Goal: Tailscale-grade onboarding with minimal backend. The operator owns the YAML repo and the config-server; nodes receive a bundle that contains just enough to make one Florete connection back to the config-server for their full state.

Operator Bootstrap

Once per cluster:

  1. florctl ca init — generate CA keypair; ca.crt committed to the repo, private key stays on the operator's laptop.
  2. Create the private git repo for YAML source-of-truth (GitHub, GitLab, Gitea, self-hosted). Only the operator needs write access; nodes never pull from it. Seed it with the cluster template: cluster.yaml, reserved entries in groups.yaml and roles.yaml, empty nodes.yaml/services.yaml/users.yaml scaffolds, the operator's own users.yaml entry (fyodor: { role: operator, nodes: [fyodor-laptop] }).
  3. Designate a management node (mgmt01 by convention) with an Internet-reachable UDP address. Declare it in nodes.yaml, publish config-server + config-publisher + metrics on it (copy from the template), and commit.
  4. Bootstrap mgmt01 manually (pre-Florete): issue its bundle with florctl issue-bundle --node mgmt01, run florctl compile, SSH to the machine, install the bundle + mgmt01.json compiled artifact, start flor agent run. Once it's up, the config-server and config-publisher services are reachable over Florete.
  5. Bootstrap the operator's own machine (the first Florete participant): issue florctl issue-bundle --node fyodor-laptop, copy its fyodor-laptop.json compiled artifact locally (same pre-Florete route, since publish isn't available yet), install the bundle + artifact, start flor agent run. The operator now runs flor as the fyodor user principal with role: operator, and florctl auto-discovers the operator's SOCKS5 port via the local agent socket (see florctl local wiring below).
  6. Run florctl publish for the first time — this is the first Florete-over-Florete call (via fyodor's SOCKS5 → config-publisher on mgmt01). From this point on, the config-server is authoritative and all further state changes flow through it.
  7. Publish a static landing page (GitHub Pages or equivalent) with generic platform one-liners for end users to install flor. No secrets on it.

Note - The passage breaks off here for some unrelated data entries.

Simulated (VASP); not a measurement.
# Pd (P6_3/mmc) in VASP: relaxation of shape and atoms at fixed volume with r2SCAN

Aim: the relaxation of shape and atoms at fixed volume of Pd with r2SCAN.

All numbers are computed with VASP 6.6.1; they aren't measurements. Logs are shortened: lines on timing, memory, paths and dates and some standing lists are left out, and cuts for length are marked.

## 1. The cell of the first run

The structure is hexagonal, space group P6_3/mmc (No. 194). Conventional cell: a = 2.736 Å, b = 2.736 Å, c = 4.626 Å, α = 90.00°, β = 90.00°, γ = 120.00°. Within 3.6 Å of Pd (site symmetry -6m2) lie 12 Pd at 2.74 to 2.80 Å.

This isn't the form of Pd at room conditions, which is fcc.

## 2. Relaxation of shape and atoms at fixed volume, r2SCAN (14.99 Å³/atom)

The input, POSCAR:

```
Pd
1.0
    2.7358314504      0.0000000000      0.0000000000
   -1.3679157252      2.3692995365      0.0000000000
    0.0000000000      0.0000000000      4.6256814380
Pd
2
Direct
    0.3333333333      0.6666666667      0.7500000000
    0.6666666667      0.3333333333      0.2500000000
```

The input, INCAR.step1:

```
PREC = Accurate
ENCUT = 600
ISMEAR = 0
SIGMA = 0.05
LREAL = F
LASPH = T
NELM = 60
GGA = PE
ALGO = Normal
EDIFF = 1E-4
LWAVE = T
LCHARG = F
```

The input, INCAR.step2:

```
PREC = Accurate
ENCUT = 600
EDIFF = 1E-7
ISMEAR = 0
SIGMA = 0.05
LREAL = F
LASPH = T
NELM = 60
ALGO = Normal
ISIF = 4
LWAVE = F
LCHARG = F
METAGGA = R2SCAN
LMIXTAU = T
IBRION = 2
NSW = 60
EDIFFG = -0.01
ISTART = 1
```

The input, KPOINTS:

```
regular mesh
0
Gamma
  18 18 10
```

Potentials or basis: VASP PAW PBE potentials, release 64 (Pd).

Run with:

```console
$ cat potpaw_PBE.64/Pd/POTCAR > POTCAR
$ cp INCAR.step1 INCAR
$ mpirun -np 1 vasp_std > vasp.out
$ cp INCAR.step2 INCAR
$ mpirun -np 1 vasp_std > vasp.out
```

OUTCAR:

Steps 4–6 are the only pre-Florete operations in the cluster's lifetime. Everything thereafter — adding nodes, users, services — goes through the normal bundle+publish+sync flow.

florctl local wiring

florctl is a Florete client; florctl publish talks to config-publisher over the cluster's own mTLS. It doesn't need its own config file: it auto-discovers context from the local flor agent.

  • florctl looks up ~/.flor/agent.sock (the local control socket that flor status already uses) and asks it: "which local SOCKS5 listener is bound to a principal with the operator role?" The agent answers 127.0.0.1:NNNN, and florctl uses that as its HTTP client's SOCKS5 proxy.
  • The config-publisher's URL (https://config-publisher.<cluster>.rete or the SPIFFE ID form) is read from cluster.yaml in the checked-out repo.
  • Fallback if the agent isn't running or the operator prefers not to depend on it: florctl --socks5 127.0.0.1:NNNN --as fyodor publish. No persistent state required.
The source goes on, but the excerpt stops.